Gaza's very own Jurassic Park
At Sharm Park in Gaza, 10-year-old Mena Al-Najjar steps through a giant doorway shaped like a dinosaur’s mouth. This day out is a new experience for her, one that will be as educational as it is entertaining.
“I’ve learned a lot about dinosaurs at school, but this is the first time I've even gotten to see them up close,” says Mena excitedly as she reacts to the simulated roars, grunts and groans of the mechanical dinosaurs and watches the slow, heavy movements of the giant models designed by a group of dedicated engineers in Gaza.
“This was just a dream at first,” says Abdullah Jodah, the director of Gaza’s Dinosaurs City in Sharm Park. He says the first time he saw such an exhibit was in Jordan and then Egypt and he began to ask himself, “Why not in Gaza?” Jodah, an ambitious young entrepreneur, says this dream was initially a challenge to bring to life, as the German engineers and the Chinese engineering company had to exert considerable pressure on Israel to allow the necessary materials into Gaza. It's hard enough to get vital humanitarian aid into the besieged strip so one can only imagine the delay and obstacles at bringing in items for a children's park.
From the time he applied for permission to bring the motorised and computerised dinosaurs into Gaza, he waited several months to finally see the materials arrive.
Dinosaurs have been a perennial favourite among generations of children, and with Jurassic World pulling in the crowds at cinemas worldwide, it's also a source of box office gold. Now Gaza wants to join the party, against the odds and in its own unique way.
According to the BBC, in the USA Jurassic World took $204.6m (£132m) in its opening weekend, making it the second-biggest opening ever, just behind 2012's Marvel's: The Avengers.
Jodah is aware of this sort of commercial and entertainment appeal of dinosaurs but he has also placed a lot of emphasis on the educational aspect of his park. He has tried to stick as close to reality as possible, keeping in mind that dinosaurs are a varied group of animals from taxonomic, morphological and ecological standpoints. Going around his park children will learn that dinosaurs first appeared during the Triassic period, 231.4 million years ago, and were the dominant terrestrial vertebrates for 135 million years.

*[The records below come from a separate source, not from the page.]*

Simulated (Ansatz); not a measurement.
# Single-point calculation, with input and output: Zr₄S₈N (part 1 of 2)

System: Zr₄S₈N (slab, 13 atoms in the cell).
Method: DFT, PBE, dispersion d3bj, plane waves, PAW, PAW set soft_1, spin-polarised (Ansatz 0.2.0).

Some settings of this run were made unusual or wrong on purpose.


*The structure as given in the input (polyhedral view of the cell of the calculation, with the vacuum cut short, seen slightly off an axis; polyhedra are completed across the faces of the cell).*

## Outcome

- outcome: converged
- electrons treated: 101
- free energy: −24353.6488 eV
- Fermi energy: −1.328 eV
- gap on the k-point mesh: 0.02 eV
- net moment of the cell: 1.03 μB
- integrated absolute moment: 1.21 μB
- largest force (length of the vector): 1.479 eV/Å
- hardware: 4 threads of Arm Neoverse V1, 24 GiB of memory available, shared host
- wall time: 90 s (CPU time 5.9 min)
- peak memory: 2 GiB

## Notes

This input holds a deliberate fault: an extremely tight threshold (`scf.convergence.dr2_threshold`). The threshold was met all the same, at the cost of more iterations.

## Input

Among the reanimated beasts featured at Sharm Park is a Tyrannosaurus Rex (T Rex), known as the killing machines of the Cretaceous period: a huge carnivore with powerful back legs, trunk and massive jaw filled with sharp teeth, which preyed relentlessly on smaller, herbivorous dinosaurs.
“We wanted to bring something new to Gaza,” says Jodah, his smile expressing his pride on seeing hundreds of people flooding in to see the robotic dinosaurs.
Mena, 10, and her cousin Hala, 11, also expressed their joy at seeing what the dinosaurs looked like.
“This is something I only saw before in textbooks, and I am happy that I am able to see, feel, and hear its noises,” says Mena, who says she will come back again, with her siblings.
“What we saw before on TV is now becoming reality in Gaza,” says Jodah, as he watches squealing children enjoying the roars of the dinosaurs.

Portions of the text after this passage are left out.